We recently travelled to Santa Barbara to go camping at the zoo https://www.sbzoo.org/learn/explore-trips/safari-sleepovers/). (Yes – it’s actually a thing.) Since we had some time before camping, we headed over to the Santa Barbara Mission.
Santa Barbara Mission is actually a working Catholic Church, not just a museum, but since the next service was hours away we decided to pay the admission to get a self guided tour of the place.
I didn’t expect the grounds to be so extensive. The tour included rooms dedicated to Chumash life at the time of the mission’s founding, a room dedicated to the Lone Woman of San Nicholas Island (Island of the Blue Dolphins by Scott O’Dell was an imagining of her life on the island), gardens, church treasures, and a cemetery.
As we wandered the cemetery, I was delighted to find the gravesite of Sister Vincentia Bermudes, and excitedly thought to myself – Someone’s been granting favors! As you can see in the photo, there were coins all over her headstone and the tree stump near her grave.
What has this simple nun been doing that deserved such gratitude? In a cemetery filled with the monuments of many wealthy families, why does this Daughter of Charity have a fairly new stone placed so prominently in the courtyard?
She was on my mind the entire weekend. When I had a chance I looked her up only to find some photos on genealogy websites and this post (http://www.jenniferlhotes.com/tag/sister-vincentia-bermudes/) by Jennifer L. Hotes – a traveller who was as mystified as I was.
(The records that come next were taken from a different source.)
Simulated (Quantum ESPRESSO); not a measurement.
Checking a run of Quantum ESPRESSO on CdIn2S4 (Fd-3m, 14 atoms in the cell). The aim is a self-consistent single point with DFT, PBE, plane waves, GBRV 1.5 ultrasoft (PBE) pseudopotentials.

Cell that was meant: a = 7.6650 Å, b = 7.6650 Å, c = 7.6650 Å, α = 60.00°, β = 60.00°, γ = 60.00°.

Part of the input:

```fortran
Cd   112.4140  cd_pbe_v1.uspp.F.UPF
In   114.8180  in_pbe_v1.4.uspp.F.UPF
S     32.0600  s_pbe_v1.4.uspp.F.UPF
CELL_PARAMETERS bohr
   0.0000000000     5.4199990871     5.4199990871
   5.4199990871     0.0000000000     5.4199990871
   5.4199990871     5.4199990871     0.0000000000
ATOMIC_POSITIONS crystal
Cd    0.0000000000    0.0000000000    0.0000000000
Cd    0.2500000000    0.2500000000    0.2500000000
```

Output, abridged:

I called the Mission to see if they had any additional information on her, and the lady that answered was surprised to hear that her stone had offerings on it. She looked her up in her records and noted that she was a Daughter of Charity – an order that was founded by St. Vincent dePaul and St. Louise deMarillac. They do extensive work helping women and children in the Santa Barbara area.
A little research led me to the website of the Daughters of Charity in Santa Barbara where they write of their founding that “the Daughters of Charity sent two young Sisters from Maryland who arrived by steamship on January 5, 1858.” (https://www.stvincents-sb.org/about-us/#:~:text=)
Sister Vincentia Bermudes died in 1863, at 20 years old, according to her gravestone. If she was one of the two brave Sisters that first arrived from Maryland she would have have been just 15 years old. It’s quite possible that she is one of the two who first arrived and ended up establishing some of the first schools and orphanages of the area. I have contacted the order to find more information about Sister Vincentia, but have not yet heard back from them.
In my research, I’ve also discovered that her stone was replaced sometime between 2006 and 2011. In photos of her headstone prior to 2017, no monetary offerings were seen. The practice of visitors leaving offerings seems to be a fairly recent one.
Why the offerings?
It’s not unusual for Catholics to make offerings to Saints for granting favors. In my upbringing, if you needed St. Anthony’s help finding a lost item, you’d promise a donation to the poor to be given once that item was found.
There’s also the custom of asking the spirits of holy and well-regarded priests, sisters, and nuns for favors to be granted with the promise of spreading the word of their help. Some parishes have campaigns for some of their revered dead to become canonized Saints. Granting favors and miracles is part of the criteria for Catholic Sainthood.
There doesn’t seem to be an organized effort for Sister Vincentia Bermudes’s sainthood. At least not yet.
My theory is that someone a few years ago prayed for her help, received it, and left an offering. Perhaps, she told others who were also helped and left offerings. Visitors then added their own coins, accompanied with wishes and prayers for good luck. From there the practice started, and hopefully it will grow. We can use all of the help we get.
As for me, I didn’t leave an offering when I was there. I didn’t have a request then, but I do now and the request is that I uncover more historical information about her. We’ll see what happens.
This week happens to be Catholic Sisters Week. I have a soft spot for Sisters. I’m named after one who was a dear family friend. I know that they can be scary, but as a child having been rolled around a convent on a dining cart with as many butter cookies that can fit on my fingers I can assure you that they are as human as the rest of us. I’m comforted to know that as they helped others in life, they also help others from the afterlife / spirit world / imaginal.